Rising waters put most of Atlantic City under water Monday as the approach of Hurricane Sandy flooded towns up and down the New Jersey shore, knocked out power to thousands and left some people stranded in water-surrounded homes, forcing rescues.
Emergency officials said they expected conditions to get much worse at evening high tide and the center of the storm could hit at about the same time.
"The city's basically flooded," said Willie Glass, Atlantic City's public safety director. "Most of the city is under water."
The same could be said of much of the southern New Jersey shore. The storm surge went over the seawall in Cape May with high tide early Monday and punched through dunes in other communities. The Garden State Parkway south of Atlantic City was shut down in both directions. Officials reported rescues in Pleasantville.
Sandy was just one component of a massive storm coming together over the eastern third of the U.S., bringing damaging wind and flooding and fears of prolonged power outages. By 11 a.m. Monday, the National Hurricane Center indicated that Sandy had strengthened with top sustained winds of 90 mph. The center was expected to make landfall in southern New Jersey late Monday night.
"It's going to be a slog through the history books but we're doing OK so far," Glass said.
Atlantic City and its casinos were ordered evacuated on Sunday. The city's historic boardwalk remained intact despite the rising floodwaters, though an old section at the north end broke up and washed away.
"It looks like it's going to be worse than the storm of '62, which was monumental," Glass said. "Saving lives and making sure everyone is safe is our priority."
State Emergency Management spokeswoman Mary Goepfert said about 115,000 residents were ordered to evacuate the state's barrier islands, and local officials ordered many more in their towns. It was not known how many heeded the warning. She said more than 2,200 people were in shelters statewide.
About 35,000 homes and businesses across the state were without power by midday Monday as officials braced for a storm surge that was expected to cause record-breaking flooding.
The streets of Atlantic City were mainly deserted.
Ron Skinner, a Harrah's employee who was heading from the boardwalk to the beach, said he was unfazed.
"It is what it is," he said. "I don't worry much."
Tom Foley, Atlantic City's director of emergency management, said officials were sweeping the city's low-lying areas, looking for people who were still in their homes.
While the plywood was tacked onto casino windows, and sandbags sat at the bottoms of doors, the boardwalk looked like it could come to life at any minute. Neon signs still flashed; lamps were lit and a string of Christmas lights extending from a casino to lamps remained lit. Bally's even kept its outdoor sound system on.
A check-cashing store was boarded up. A pizza place sat empty, rain hitting the white facade of the only building on the block. Rain dripped down the elephants in front of the Trump Taj Mahal Casino Resort, and a piece of sign hung from a billboard, swaying in the wind.

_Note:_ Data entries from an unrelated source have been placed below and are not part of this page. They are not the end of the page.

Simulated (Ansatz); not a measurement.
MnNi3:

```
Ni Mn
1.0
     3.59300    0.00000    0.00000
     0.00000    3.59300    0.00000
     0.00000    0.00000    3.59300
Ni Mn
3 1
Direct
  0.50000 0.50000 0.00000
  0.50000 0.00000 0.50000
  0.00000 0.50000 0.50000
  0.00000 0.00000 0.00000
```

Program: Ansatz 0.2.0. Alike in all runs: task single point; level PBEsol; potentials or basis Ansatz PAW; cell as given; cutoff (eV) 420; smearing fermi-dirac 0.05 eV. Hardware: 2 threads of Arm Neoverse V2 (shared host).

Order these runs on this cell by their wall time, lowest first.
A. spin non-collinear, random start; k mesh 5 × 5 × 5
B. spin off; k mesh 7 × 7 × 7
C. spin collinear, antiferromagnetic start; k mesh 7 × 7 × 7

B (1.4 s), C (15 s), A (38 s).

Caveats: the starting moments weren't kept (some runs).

A traffic light near the Atlantic City Expressway dangled precariously, turning 360 degrees before giving out. Water still spraying up from a fountain was blown sideways. On one street, water rose about four inches in a half hour.
President Barack Obama signed an emergency declaration for New Jersey on Sunday, allowing the state to request federal funding and other assistance for action taken in advance of the storm.
Christie, who urged people last year to "get the hell off the beach" as Hurricane Irene approached, urged residents of the state's narrow barrier islands to move to higher ground. By midday on Monday, he said, some people who had not gone inland may be stuck for the duration of the storm.
"This is not a time to be a show-off, this is not a time to be stupid. This is the time to save yourself and your family," he said.
Those who had chosen to stay were putting themselves in harm's way, he said.
Christie said every school in New Jersey was closed for Monday and more than half the districts had already decided to call off classed for Tuesday. Most businesses across the state seemed to be closed, even some fast-food places as far from the shore as Cherry Hill.
At New Jersey's southern tip in Cape May, Victorian Hotel owner John Cooke got all his guests checked out by Sunday. But as president of the Chamber of Commerce, he decided to stay himself so he could update other business owners on the situation. "It's important for me to be here to be here to communicate," he said.
Atlantic City's 12 casinos closed for only the fourth time in the 34-year history of legalized gambling here. State parks also shut down.
Residents of northern New Jersey river communities braced for another round of the flooding that has become commonplace for them. Pompton Lakes has been hit by flooding several times in the last decade, most notably last year after Irene swept through the area and left dozens of businesses and homes severely damaged.
Some in the town were already putting belongings out near the curb, in advance of the storm.
"People are worst-case-scenario-ing it," said Kevin Gogots, who has lived in the town since the early '80s. "They're figuring, divide and conquer: They'll take the stuff they want to save and put the rest out. Of course, if the street floods again we'll just have things floating around."